I love Michael Cho's high-contrast, two-tone images of everything from street scenes to superheroes. (Have a look at his blog.) This book is much more the former--drawings he's done around his home town of Toronto.

* ^ BEFORE WATCHMEN: MINUTEMEN #1

I've never seen a Darwyn Cooke comic that wasn't at least a pleasure to look at. But I also can't think of many comics about which I've felt this intensely conflicted, and beyond the obvious maddening things about this project (among them the fact that Watchmen is a hermetically perfect sphere that doesn't need anything not already present on the page), I would really, really love to see Cooke work on something that was entirely his own creation. In circumstantially related releases, Chris Roberson and Mike Allred's iZombie #26 is out this week too.

* % DARK AVENGERS #175

The Brian Michael Bendis/Mike Deodato incarnation of Dark Avengers was essentially a continuation of the Warren Ellis/Deodato period of Thunderbolts--they've got very similar concepts, in some ways--and with this issue, Jeff Parker and Declan Shalvey's Thunderbolts changes its title to get in on the still-apparently-golden Avengers franchise.

* DIAL H #2

I wasn't totally convinced by the first issue of China Miéville and Mateus Santolouco's revival of what's arguably DC's most naff superhero franchise, but I trust Miéville's writing enough that I'm still very curious to see where this goes.

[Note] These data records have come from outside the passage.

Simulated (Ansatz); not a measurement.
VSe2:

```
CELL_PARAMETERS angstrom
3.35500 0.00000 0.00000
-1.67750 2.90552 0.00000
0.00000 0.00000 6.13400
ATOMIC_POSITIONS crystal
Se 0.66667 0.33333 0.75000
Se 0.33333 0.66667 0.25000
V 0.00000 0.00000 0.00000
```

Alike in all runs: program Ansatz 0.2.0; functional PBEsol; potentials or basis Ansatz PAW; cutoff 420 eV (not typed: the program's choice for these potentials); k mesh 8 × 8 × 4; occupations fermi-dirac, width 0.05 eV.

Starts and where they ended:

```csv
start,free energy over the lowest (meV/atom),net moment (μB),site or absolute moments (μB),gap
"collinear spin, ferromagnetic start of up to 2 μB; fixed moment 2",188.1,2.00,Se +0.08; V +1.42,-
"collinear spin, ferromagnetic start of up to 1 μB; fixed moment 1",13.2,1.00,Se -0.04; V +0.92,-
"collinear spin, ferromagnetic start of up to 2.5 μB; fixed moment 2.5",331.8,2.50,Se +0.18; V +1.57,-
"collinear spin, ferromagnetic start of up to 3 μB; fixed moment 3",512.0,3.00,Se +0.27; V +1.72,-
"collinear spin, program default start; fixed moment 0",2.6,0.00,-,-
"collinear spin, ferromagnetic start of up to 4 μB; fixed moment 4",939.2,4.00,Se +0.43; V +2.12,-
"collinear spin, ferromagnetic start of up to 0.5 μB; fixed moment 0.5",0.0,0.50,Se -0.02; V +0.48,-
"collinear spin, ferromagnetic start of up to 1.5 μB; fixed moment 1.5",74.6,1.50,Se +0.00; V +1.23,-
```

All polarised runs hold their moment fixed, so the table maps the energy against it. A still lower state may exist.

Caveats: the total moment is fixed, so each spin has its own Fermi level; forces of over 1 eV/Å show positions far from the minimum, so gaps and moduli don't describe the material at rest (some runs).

% DMZ VOL. 12: THE FIVE NATIONS OF NEW YORK

The wrapup of Brian Wood and Riccardo Burchielli's little Vertigo title that could. DMZ wasn't an easy series to love--it didn't offer the obvious pleasures of, say, Y: The Last Man or Fables, or the consistency and goal-directedness of 100 Bullets. But it was a very smart series, with an incredibly strong aesthetic, and it's the best American comic about the Iraq war so far. I think it'll be a fascinating period piece to come back to in future decades.

* ^ EARTH 2 #2

When I got off an airplane last Friday, there was a message waiting for me from a cable TV network that said they'd really like to interview me about Green Lantern was coming out. I wrote back and explained that this was not the first gay superhero or the first gay comic book character, and that the Green Lantern in question was not the first one most people would think of when you said "Green Lantern" (or the second, or the third), and had really only been a minor supporting character for the past 60 years or so, and that, as with so many things, It's Complicated. James Robinson writes, Nicola Scott draws. Also this week: Earth 2's companion title, Worlds' Finest #2, by Paul Levitz, George Pérez and Kevin Maguire--I really enjoyed the first issue, although it has one of the worst logos I've seen recently.

^ % ED THE HAPPY CLOWN

This is, I believe, the fifth iteration of Chester Brown's early masterpiece--specifically, a totally bonkers, super-scatological, sexually and religiously confused, deeply felt early masterpiece, originally serialized in Yummy Fur in the '80s, collected twice before (with different endings), and re-serialized a couple of years ago. This version is a $25 hardcover, with a new foreword and notes (presumably the notes from the recent serial version).

* GREEN ARROW #10

Written by Ann Nocenti, drawn by Oliver Nome--the latter of whom is currently trying to raise money for a life-saving operation. If you like his work, maybe think about buying a page or two of his original art.

* JOURNEY INTO MYSTERY #639

Kieron Gillen and Richard Elson (I believe) launch a new storyline, two weeks after the last issue, and one week after the conclusion of "Exiled." Just go ahead and make Gillen's J.I.M. a weekly, Marvel! That would totally work! Speaking of comics-making machines, this week also sees Matt Fraction and Salvador Larroca's Invincible Iron Man #518, as well as Fraction and John Romita Jr.'s Avengers Vs. X-Men #5.

^ % MAGGIE THE MECHANIC

So you hear people talking all the time about Jaime Hernandez and how he's one of the most amazing cartoonists working in the English language and all that, and there are so many Love and Rockets collections in so many formats, and where do you start? If you're one of the people who prefers to start at the beginning, there is a new printing of this stout little paperback out this week, which collects his earliest, sci-fi/punk-type "Locas" and "Mechanics" stories, as well as a new printing of the second volume, The Girl From H.O.P.P.E.R.S., in which he hits the groove in which he's stayed most of the time since then. I never get tired of re-reading these.

* POPEYE #2

Roger Langridge writes; Ken Wheaton draws one story, the mighty Tom Neely the other (involving Sappo, and let me just say that it takes a hardcore E.C. Segar fan to ever want to write a Sappo story). I don't know how many people noticed in the first issue that Popeye's first line of dialogue here was the same as his first line from "Thimble Theatre" ("D'ja think I'm a cowboy?"), but it put me at ease right away.